Components of Apache Flume
What is the role of interceptors in Apache Flume? Using the Interceptors we can alter the Flume Events or inspect the Events. The interceptors are placed in between the Source and the Channel so that whatever the events are to be sent to the Channel they can be inspected or filtered, in case we don’t want some of the events to be passed, by the interceptor.
For example, say we are streaming all the log files from an application server; it will have a number of different types of log files like info log, warning log, trace log, etc. and in case we are not interested in the trace logs, they can be filtered using the interceptors so that they will not be passed through to the Channel.

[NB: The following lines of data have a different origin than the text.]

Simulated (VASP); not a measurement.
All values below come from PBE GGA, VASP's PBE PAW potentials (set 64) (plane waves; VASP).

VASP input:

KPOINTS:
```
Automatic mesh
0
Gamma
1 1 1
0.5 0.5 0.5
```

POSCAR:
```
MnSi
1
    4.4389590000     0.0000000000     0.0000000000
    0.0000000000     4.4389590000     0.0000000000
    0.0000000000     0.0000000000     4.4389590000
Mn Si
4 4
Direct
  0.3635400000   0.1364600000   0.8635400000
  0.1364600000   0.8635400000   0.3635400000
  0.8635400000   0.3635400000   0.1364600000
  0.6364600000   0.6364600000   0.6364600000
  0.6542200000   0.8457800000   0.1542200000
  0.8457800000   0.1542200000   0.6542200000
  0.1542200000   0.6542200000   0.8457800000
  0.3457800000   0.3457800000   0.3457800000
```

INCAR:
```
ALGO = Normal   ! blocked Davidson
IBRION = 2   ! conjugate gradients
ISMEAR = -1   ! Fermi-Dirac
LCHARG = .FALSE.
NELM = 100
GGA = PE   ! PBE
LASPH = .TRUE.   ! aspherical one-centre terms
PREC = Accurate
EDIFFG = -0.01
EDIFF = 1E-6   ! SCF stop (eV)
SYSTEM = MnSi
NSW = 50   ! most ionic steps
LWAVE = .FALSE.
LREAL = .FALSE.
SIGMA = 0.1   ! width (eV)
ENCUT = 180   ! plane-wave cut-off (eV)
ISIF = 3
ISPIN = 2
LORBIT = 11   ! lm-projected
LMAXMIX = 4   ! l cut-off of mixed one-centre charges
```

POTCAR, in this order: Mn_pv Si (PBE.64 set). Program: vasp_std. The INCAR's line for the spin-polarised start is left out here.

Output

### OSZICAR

An Interceptor can either be between the Source and the Channel or in between the Channel and the Sink. And it is not necessary that there should only be a single interceptor; there can be multiple interceptors too. If there are more than one interceptors, the Flume events generated have to pass through all these Interceptors one by one and the interceptors will have some logic inside so that undesirable data is filtered out; hence, it can be said that when events pass through the interceptors, enrichment of data is done. So, this is the role of an interceptor in Apache Flume.
The Sink Processor is another important component of Apache Flume; there are many uses of the Sink Processor like:
- Sink Processor is the mechanism through which we can create failover paths.
- In case there are a lot of events, we can configure the load balance using the sink processor so that the load can be distributed to multiple sinks.